We have created a list of 100 lists representing each of the particles. Each list contains (x,y,theta) coordinates.
Each time the robot moves straight, the X coordinate is updated with: X = X + (D+e)cos(theta), the Y coordinate with: Y = Y + (D+f)sin(theta) and theta with: theta = theta + g where e, f and g are error terms created from a random sample of a Gaussian distribution with a mean of 0 (as on average the robot should end up in the same place) and standard deviation of 1/16 as we found this value to closest reflect the deviation of +/- 3cm we are experiencing.

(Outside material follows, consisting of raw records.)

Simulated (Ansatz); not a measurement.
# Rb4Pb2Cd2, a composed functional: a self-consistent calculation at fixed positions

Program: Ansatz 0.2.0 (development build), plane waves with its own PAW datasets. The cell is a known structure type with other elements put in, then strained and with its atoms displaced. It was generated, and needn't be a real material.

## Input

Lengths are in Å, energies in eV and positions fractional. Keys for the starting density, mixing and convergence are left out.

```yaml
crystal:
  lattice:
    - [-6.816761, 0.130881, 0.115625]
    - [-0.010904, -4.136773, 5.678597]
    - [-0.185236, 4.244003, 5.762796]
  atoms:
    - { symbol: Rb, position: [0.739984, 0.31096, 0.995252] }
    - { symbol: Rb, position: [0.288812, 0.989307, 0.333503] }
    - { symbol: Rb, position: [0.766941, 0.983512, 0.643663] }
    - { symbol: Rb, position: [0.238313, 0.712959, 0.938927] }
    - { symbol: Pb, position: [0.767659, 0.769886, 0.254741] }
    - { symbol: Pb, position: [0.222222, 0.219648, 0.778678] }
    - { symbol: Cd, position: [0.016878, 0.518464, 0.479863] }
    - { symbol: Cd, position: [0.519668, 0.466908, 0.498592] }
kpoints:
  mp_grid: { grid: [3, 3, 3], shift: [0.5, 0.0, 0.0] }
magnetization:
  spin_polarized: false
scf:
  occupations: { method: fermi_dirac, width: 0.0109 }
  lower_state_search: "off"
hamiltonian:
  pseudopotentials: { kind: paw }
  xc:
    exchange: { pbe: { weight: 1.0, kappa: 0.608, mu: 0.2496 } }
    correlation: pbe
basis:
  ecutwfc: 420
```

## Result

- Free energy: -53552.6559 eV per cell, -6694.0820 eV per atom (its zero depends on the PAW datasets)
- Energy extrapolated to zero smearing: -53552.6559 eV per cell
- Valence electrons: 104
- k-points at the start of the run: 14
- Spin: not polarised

In each turn we update all the particles with new theta values as : theta = theta+g+angle
Now we had the array set up containing all the projected points of the robot based on it's probable deviation from the prescribed path, it would be useful to have a function which will allow us to move to a particular point in 2D space. The robot would automatically adjusting it's position based on how far it expects to deviate from where it thinks it is. To do this we have implemented a function navigate_to_waypoint which takes an X and Y point as arguments (in meters). The robot looks at where it thinks it is based upon it's mean position, and calculates how far it needs to travel in order to reach the point assigned to it. To make the most direct route we turn by calling set_robot_pose which changes the angle of the robot based upon a starting reference of 0. The robot can then travel the hypotenuse of the X and Y values to allow it to reach the prescribed point (via the shortest route possible).
We managed to implement this correctly and have a video of the robot travelling to (0.5, 0), (0, 0.5) and then returning to (0,0). Link
1: When placed facing and perpendicular to a smooth surface such as a wall, what are the minimum and maximum depths that the sensor can reliably measure?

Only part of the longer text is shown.